We’ve been looking forward to The Witch for more than a year, and the dark Puritan horror film has finally been released and it’s definitely worth your time.
Filmed for about $3.5 million, The Witch has made almost $24 million in the five weeks it’s been in theaters.
The debut film of writer-director Robert Eggers, the story focuses on a Puritan family that’s banished from their community, thanks to the father’s stubborn refusal to obey the will of the plantation elders. Uprooted, the parents and their five children try to make a fresh start on an isolated farm near a dark, foreboding forest. Things go wrong very quickly. When their infant son vanishes under the care of eldest daughter Thomasin (Anya-Taylor Joy), the family caves in upon itself. Religion and fear haunt their every move, and despite her proclamations of innocence, Thomasin becomes the crucible of blame, especially from her bereft mother. Consumed with grief, the mother is played by the excellent Kate Dickie (Lysa Arryn on Game of Thrones), and when prayer fails to bring either restoration or comfort, she quickly looks to more immediate sources of accountability.

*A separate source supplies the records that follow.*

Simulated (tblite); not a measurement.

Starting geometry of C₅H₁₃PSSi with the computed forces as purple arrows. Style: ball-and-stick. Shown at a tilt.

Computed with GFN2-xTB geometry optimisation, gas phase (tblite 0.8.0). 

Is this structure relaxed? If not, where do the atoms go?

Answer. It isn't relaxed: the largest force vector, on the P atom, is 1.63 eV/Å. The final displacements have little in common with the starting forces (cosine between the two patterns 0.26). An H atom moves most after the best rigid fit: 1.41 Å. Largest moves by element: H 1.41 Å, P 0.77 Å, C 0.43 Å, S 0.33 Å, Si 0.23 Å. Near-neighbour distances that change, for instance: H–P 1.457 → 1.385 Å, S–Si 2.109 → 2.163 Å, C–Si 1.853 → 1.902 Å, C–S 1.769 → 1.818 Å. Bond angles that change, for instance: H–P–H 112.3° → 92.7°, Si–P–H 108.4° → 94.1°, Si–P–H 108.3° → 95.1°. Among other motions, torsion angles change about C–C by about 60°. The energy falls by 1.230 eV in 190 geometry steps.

The Witch explores the thorny terrain between faith and fact, between delusion and spirituality.
Then there's Black Phillip.
I would have liked The Witch even more if it kept the question of the actual vs. the imagined a bit more in the unanswered shadows of the audience's imagination, and spent more time in psychologically murky middle ground. As it is, the film makes it pretty clear what's tangibly occurred.
But I loved The Witch, and it's a beautifully shot, almost Bergmanesque horror film of incredibly convincing and severe Puritan mood. As Thomasin, Joy carries the film on her narrow shoulders with tremendous skill as a young girl poised between the innocence of childhood and the pull of genuine darkness. If you like atmospheric horror that truly unnerves, Black Phillip cordially invites you to take a stroll in the woods.